This is another letter that I’ll break into two parts. As he says in the letter, this is a “chatty” piece.
November 15, 1965
Well I sure am glad to learn that you are still in “the land of the living,” and that some of my ramblings did not offend you.
I guess (us middle agers) you are, but I am not, but I am not going to call myself old yet. Hey! That don’t sound right, I meant that you are approaching middle age and that I AM old, are inclined to follow along as our parents did. I came from probably the most “rock ribbed” Republican State in the Union (Maine). And before the advent of FDR they used to say “as goes Maine, so goes the Nation.” What a ribbing we have taken since 1932 though.
Yes! When I was a child the word Democrat was a bad word. Of course that was ridiculous as they were probably better informed and further ahead than we were. At any rate as I remember it, they were the first to grab onto the Welfare State.
You must have gotten married very young as I just know you are more than twenty years younger than I am. We were also married during the depression and I’m telling you that in the State of Maine it was just horrible. A great many of us are poked fun at today because we still “cut corners” and try to save a little, and that is probably a result of the fear that the depression instilled in us. I, for instance, never had a new car in my life. I never expect to. I bought my Pontiac (1962 Bonneville) for $2200 less than the original owner paid for it. He wanted a new car every year and buys one but he takes a terrific depreciation, which I of course can’t afford to do. I just hunt around until I find a car that looks as good as new, find out who owned it if possible and buy it.
As you say “the kids of today” are spoiled no end, and that most certainly includes mine. I think they are but Mama does not think so. They have always had the best of everything from Tricycles, to Bicycles, to Skis, Skates, clothes, Stereos, Musical Instruments and what have you, but of course by today’s standards they don’t have everything I suppose. Bob is in his third year at college and I actually think he is about the only student on the Campus who does not have his own car. When he is home and has a date of course he uses mine, but I just cannot afford to help him through and run another car also. Mama says that I spend a third of what I earn on mine, and she is not far from wrong, but I tell her that it is my office, my salesroom and practically my home, and a little corner store doing the Gross business that I do would pay a couple hundred dollars a month for rent, have to have a couple of clerks and have heat and lights and all that to pay besides, so looking at it that way, my car is the cheapest way to do business I guess.
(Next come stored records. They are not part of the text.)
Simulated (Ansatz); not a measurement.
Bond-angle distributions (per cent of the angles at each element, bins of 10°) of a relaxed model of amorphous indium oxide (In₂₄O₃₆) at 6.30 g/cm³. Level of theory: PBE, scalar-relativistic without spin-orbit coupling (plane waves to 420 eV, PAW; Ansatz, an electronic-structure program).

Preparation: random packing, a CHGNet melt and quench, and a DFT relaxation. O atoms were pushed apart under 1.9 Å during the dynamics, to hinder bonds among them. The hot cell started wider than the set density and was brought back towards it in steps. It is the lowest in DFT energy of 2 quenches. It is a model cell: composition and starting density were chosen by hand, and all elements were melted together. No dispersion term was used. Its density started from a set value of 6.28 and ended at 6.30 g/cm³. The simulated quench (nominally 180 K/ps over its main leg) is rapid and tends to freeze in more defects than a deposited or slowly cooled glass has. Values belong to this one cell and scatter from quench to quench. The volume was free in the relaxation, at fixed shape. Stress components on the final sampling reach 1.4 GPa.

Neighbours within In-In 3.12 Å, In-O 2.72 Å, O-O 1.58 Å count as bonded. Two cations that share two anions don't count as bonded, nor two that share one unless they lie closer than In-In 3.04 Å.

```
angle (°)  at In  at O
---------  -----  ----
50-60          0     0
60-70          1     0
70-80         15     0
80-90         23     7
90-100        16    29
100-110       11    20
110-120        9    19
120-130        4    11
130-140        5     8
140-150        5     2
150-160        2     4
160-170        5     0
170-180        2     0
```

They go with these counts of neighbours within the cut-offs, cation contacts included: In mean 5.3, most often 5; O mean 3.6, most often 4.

Yes Sir! During the first years of our marriage and the depression, we actually went hungry. Always had fish and potatoes or bread and milk or something for the children, but many a day Mama and I have gone without meals. I worked from daylight until dark and often did not even see my children except when they were asleep, as it was dark when I went to work and dark when I got home. I worked six days a week, nine hours a day for $11 a week, for an Italian contractor that was building a strip of road in Maine, and he was brutal to work for. These kids don’t believe it if you tell them that today. They say “Oh! All you old timers have some tall stories to tell.”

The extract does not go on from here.